17/08/2020 21:25 BST | Updated 18/08/2020 00:17 BST

How The Government Changed Its Tuned On Controversial Exams Algorithm

From "robust system" to the "wrong road" in five days.

Gavin Williamson poses for a photo in his office at the Department of Education in London following the announcement that A-level and GCSE school results in England will now be based on teachers' assessments of their students.

For five days, the UK government staunchly defended the controversial algorithm that determined A-level grades before ditching the model because of “significant inconsistencies”.

On Monday, ministers announced they will allow for results to be based on teachers’ predicted grades for their students, rather than a “standardisation model” that saw the A-level grades of almost 40% of students downgraded from what they had originally been awarded.

It followed criticism from students and headteachers and complaints from dozens of Tory MPs, and came more than a week after the Scottish government was forced into its own U-turn after a backlash about the moderation system used there.

Yet despite the advance notice of the chaos, UK government ministers repeatedly insisted they would not follow the example set in Holyrood, arguing an appeals system would resolve most problems.

The government in England on the eve of the results outlined a “triple lock” process: this would allow a pupil to either accept their calculated grade, appeal to receive a valid mock result, or sit a new exam in the autumn.

And ministers didn’t appear likely to budge after prime minister Boris Johnson summed up the government line when defending the “robust” system. On Thursday, he told reporters that the results were “good” and are “dependable for employers”.

Speaking on Sky News on the same day, Williamson was clear there would be no volte face.

He was asked by Niall Paterson: “Can you give a cast-iron guarantee, triple-locked if you will, that you will not be forced into an embarrassing U-turn?”

“Absolutely,” replied Williamson.



That day, the president of the National Union of Students launched a petition against the policy and accused the government’s system of being “racist and classist”.

Larissa Kennedy made the comments on Twitter, writing: “Congrats to those getting results today.

“Due to a classist, racist moderation system, not everyone will receive the grades they deserve.”

The petition claimed the Department for Education’s “triple lock” system amounted to “educational inequality” and was based on a “ridiculous algorithm” which unfairly prejudices students from less advantaged backgrounds.

Dr Michelle Meadows, executive director for strategy, risk and research at Ofqual, responded that there is “no evidence of systematic bias” in the moderation system.

Still little sign of a U-turn.



On Friday, scrutiny of the impact of the moderation heightened.

With neither the Department of Education or education watchdog Ofqual yet to signal any alteration in the policy, Williamson’s Whitehall department were moved to post a blog that claimed it had “debunked” misleading claims in the media.  
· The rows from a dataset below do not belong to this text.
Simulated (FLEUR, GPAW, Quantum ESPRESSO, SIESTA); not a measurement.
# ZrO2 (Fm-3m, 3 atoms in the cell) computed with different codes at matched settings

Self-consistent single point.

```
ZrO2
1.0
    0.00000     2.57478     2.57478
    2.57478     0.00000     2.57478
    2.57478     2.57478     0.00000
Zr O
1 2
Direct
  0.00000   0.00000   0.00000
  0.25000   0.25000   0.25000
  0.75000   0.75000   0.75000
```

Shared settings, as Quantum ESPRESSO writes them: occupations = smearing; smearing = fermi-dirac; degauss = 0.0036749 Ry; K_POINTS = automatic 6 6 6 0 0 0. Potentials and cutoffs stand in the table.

The blog, largely an exercise in semantics, was readily re-tweeted by senior Tories, including by former education secretary Michael Gove. It repeatedly makes a defence of the now ditched “standardisation model” and even suggests it is superior to the “entirely different” approach taken in Scotland.



On Saturday, students marched on Westminster and called for the education secretary to be fired. Placard-waving demonstrators chanted “Sack Gavin Williamson!” and “Teachers not Tories!”.

On the same day, Williamson gave an interview in The Times where he defended the model once more – and knocked the system deployed north of the border.

“No U-turn, no change,” he told the paper’s Steven Swinford, adding that “there aren’t any controls, you’ve got rampant grade inflation” in Scotland.

The message was clear: England had done it better than Scotland, and there would be no junking of the algorithm.



Fast forward two days and suddenly there is a very different tone, with the morning briefing to journalists in the Westminster lobby hinting at an imminent big announcement

By the afternoon, Ofqual’s chairman Roger Taylor, fronting that announcement, admitted the regulator had gone down the “wrong road”. And Williamson said he now accepted the model had produced more “significant inconsistencies” than could be rectified through an appeals process. 

Remarkably, the minister claimed the scale of the problem had only become clear over the weekend. “As we looked in greater detail over Saturday and Sunday, it became evident that further action needed to be taken,” he said, which commentators took as an attempt to blame the regulator for the fiasco.